The City of Windhoek is finalising the appointment of a headhunting agency to recruit a suitable chief executive officer, after advertising the post four times and failing to find a replacement for Niilo Taapopi, whose contract expired in December 2014.
Fillemon Hambuda is currently the acting CEO.
The chairperson of the City’s CEO recruitment panel Sven Thieme said they are in the process of finalising the appointment of a headhunting agency.
Asked whether the position will be advertised again, Thieme said it had been already been advertised four times, and there is no point in doing the same thing again.
He said the dream was to conclude the recruitment of the new CEO by the end of May, but with all the public holidays this month, this was unlikely to happen.
Contacted for comment, Urban and Rural Development Minister Sophia Shaningwa said she had instructed the City to re-advertise or headhunt, to ensure that a suitable person is found.

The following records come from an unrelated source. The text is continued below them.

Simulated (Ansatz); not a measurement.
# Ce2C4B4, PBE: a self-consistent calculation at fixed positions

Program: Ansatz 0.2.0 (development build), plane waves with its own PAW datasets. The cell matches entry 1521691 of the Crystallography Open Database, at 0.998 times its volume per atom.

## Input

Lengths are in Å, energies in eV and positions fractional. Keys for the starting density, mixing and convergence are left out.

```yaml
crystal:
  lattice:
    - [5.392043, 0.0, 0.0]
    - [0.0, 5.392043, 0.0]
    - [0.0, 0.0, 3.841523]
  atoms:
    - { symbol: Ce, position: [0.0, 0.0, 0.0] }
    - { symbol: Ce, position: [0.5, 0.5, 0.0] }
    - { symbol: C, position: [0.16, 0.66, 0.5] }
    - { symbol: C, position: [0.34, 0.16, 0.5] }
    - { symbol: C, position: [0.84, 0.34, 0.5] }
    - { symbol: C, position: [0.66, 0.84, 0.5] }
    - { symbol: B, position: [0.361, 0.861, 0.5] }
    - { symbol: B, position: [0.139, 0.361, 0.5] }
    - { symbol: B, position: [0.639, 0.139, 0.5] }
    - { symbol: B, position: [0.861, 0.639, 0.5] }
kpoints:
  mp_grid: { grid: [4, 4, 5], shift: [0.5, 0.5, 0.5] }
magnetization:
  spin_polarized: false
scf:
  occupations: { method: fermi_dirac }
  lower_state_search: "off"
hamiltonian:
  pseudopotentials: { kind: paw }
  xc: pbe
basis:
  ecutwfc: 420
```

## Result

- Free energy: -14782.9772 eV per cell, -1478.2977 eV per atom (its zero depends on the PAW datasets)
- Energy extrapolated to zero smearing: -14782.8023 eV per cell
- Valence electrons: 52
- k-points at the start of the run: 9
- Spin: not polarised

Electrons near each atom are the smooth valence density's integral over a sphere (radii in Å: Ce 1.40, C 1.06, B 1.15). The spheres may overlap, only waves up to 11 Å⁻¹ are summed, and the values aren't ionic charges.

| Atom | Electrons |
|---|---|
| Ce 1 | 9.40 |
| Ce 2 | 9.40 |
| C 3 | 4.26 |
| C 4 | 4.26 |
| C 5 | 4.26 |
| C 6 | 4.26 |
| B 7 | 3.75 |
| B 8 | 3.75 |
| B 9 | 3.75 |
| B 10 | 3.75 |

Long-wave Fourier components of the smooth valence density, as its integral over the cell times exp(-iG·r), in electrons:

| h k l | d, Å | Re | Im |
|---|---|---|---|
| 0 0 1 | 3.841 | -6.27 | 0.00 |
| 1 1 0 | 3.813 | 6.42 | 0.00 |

“They are always informing me on their predicament. I advised them to either re-advertise or headhunt. How they do it is entirely up to them,” she said.
Asked how she feels about the length of time the position has been vacant, Shaningwa said how she feels is not important, and that finding a suitable candidate remains the aim.
“It’s about finding the right candidate,” she reiterated.
City councillor Joseph Kauandenge, who expressed his disappointment with the lack of pace associated with the recruitment process, said: “It I a very critical position and to be vacant this long is counterproductive.”
Kauandenge revealed that previously someone had been shortlisted, but she would have needed to have spent two years being an understudy, before taking over the reins.
Asked about others who have been shortlisted in the past, he said they were told that the individuals did not meet the criteria.
In March, a special City of Windhoek Management Committee meeting took place, while a special council session was also held to make a decision about the vacant CEO position.
This followed an instruction by Shaningwa to the council to expedite the recruitment of a new CEO
At the special meeting, the new city councillors had to acquaint themselves with documents regarding the recruitment of a new CEO.
“These documents are very sensitive documents and involve people’s CVs and other personal data, so they were not allowed to go home with these documents,” a source said at the time.
This allegedly infuriated Kauandenge, who is said to have walked out of that meeting.
“I find it outrageous that people who have been sitting with this information for the past two years, and who have failed to appoint the CEO on four different occasions, are now giving us an hour to read a thick document like that,” Kauandenge later wrote in a press statement.
“This document is about 90 pages long. It contains the whole process followed since the start of the first advertisements and interview panel recommendations.
“To make matters worse we were told to read that thick document in an hour and then apply our minds as to what is the way forward in terms of the appointment of the new CEO,” Kauandenge said.
According to him, equally disturbing was the fact they could not take the document home.
“An institution that cannot trust its own councillors with sensitive information, is an institution that itself has too much baggage to hide, nothing more and nothing less.
“What I refuse to accept and will fight with all at my disposal is my right as an elected councillor to have a right to information in the execution of my duties,” Kauandenge said.
“As much as they (Swapo) have a majority, I refuse to become a ‘yes man’ and accept decisions that border on limitations on my fundamental human rights. I refuse to become a zombie that only responds to the voice of its master.”
He said the council management committee should be called to order, as they had erred in the application and interpretation of the rules.
“I will continue to seek other avenues, including a legal opinion on this matter on the way forward,” Kauandenge added.